Dawn Reader

Dawn Reader
from Open Door Coffee Co.; Hudson, OH; Oct. 26, 2016

Thursday, August 24, 2017

And School Starts ...



I have to confess that I feel a little ... weird ... this time of year. For most of my life, when the last day lily croaked, when the sky darkened earlier in the evening, when the Browns and Indians were playing at the same time, it was Back-to-School Time for me.

I entered kindergarten in the fall of 1950. Graduated from high school in the spring of 1962. From college in the spring of 1966. So ... for sixteen consecutive years I was heading off the school in late summer to sit in class and daydr--uh, learn.

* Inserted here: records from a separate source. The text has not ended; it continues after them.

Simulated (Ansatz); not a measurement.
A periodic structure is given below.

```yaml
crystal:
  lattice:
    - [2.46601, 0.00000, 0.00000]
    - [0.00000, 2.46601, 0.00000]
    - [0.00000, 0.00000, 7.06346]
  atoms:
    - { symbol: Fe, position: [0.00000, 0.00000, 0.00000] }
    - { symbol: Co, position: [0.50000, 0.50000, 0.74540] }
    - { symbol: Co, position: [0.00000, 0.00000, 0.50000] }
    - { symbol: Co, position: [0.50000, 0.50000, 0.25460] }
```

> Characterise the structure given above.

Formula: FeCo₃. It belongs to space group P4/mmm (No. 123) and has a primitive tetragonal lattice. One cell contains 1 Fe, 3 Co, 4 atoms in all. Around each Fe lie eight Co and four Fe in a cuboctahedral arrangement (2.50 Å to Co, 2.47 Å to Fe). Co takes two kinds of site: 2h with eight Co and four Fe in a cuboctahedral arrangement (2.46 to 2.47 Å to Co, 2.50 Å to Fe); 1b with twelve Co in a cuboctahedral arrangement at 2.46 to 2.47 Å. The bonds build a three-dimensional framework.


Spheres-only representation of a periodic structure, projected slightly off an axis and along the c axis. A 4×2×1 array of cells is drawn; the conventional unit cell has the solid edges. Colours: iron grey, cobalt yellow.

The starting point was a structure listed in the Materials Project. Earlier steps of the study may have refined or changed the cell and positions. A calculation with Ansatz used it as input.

And then in the fall of 1966, I headed off to school again, this time as a rookie middle-school English teacher (Grade 7; Aurora Middle School; Aurora, Ohio). And I would continue doing so for thirty more years, retiring in January 1997.

I had not spent all that time in Aurora. One year Joyce and I taught at Lake Forest College in Illinois (1978-79), then two years at Western Reserve Academy (1979-81: I quit in a salary snit; Joyce stayed till 1990); then a year of teaching frosh English at KSU (+ working in a bookstore); then--in the fall of 1982 I started again in Aurora (this time with 8th graders) and stayed until my retirement.

During all those teaching years, I did have a couple of sabbatical years--one leave-of-absence (two were grad-school related, another was to accommodate my Jack London research)--but when you know you're going back to teach, a sabbatical year almost seems like an extended summer vacation (one that features some snow) rather than, you know, The End.

After I retired from Aurora, I still taught in Hiram's Weekend College for a bit ... then ... I shut it down in, oh, about 1999. Two years later, my friend Tom Davis (who was head of the English Department at WRA) invited me back--and I taught ten more years, until June 2011, when I Hung Up the Spikes for the last time. (I had one year off at WRA for health-related issues.)

And since then? Well, the late summers have felt ... weird.

I see the back-to-school signs in the shop windows; I see school buses on their practice runs; I see athletes in pre-school practices; I see the many Facebook posts from parents (most are former students!) who are sending their kids off to school; I hear people talking about it in the coffee shop ...

And, as I said, it's just weird not to be a part of it any longer.

Occasionally, someone will ask me if I miss it.

Yes and no.

I miss the kids, my colleagues--and the feeling that I'm doing something ... important.

I do not miss the paper-grading and course- and lesson-planning that consumed evenings and weekends and holidays throughout my career.

I do not miss, especially, the Testing Mania that has swarmed over the public schools like some kind of Biblical plague. (The plague was just arriving when I left in Jan. 97.)

But ... the kids ... the colleagues ... the classroom exchanges ... There's really no replacement for them.

I keep busy. I have two blogs. I write. I review a book a week for Kirkus Reviews. I read stuff I've always meant to. I read new stuff. I read some newer writers I've never had time for. I go to movies. I spend lots of time with The Love of My Life. I write to my mom, to friends (snail-mail!). I work out (most) every afternoon. (I used to love exercising; now--with age and declining health--I find it more and more difficult--even odious.) I go to bed a lot earlier than I used to. Bed--where I read about an hour, then stream some things ...

We still travel a little. We just got back from the Stratford Theatre Festival in Canada (our fifteenth consecutive year--saw 11 plays in 6 days!). Soon, we're going to Lenox, Mass., to help celebrate my mom's 98th birthday. I've been hoping to take one more trip back to Oklahoma to see the various shrines of my boyhood. Not sure that will happen. But if I could do it this fall ... ?

But still. As I sit in my coffee-shop chair next to the window, many school buses pass by me--not fifteen feet away.

And I feel ... loss. There's really no other word for it.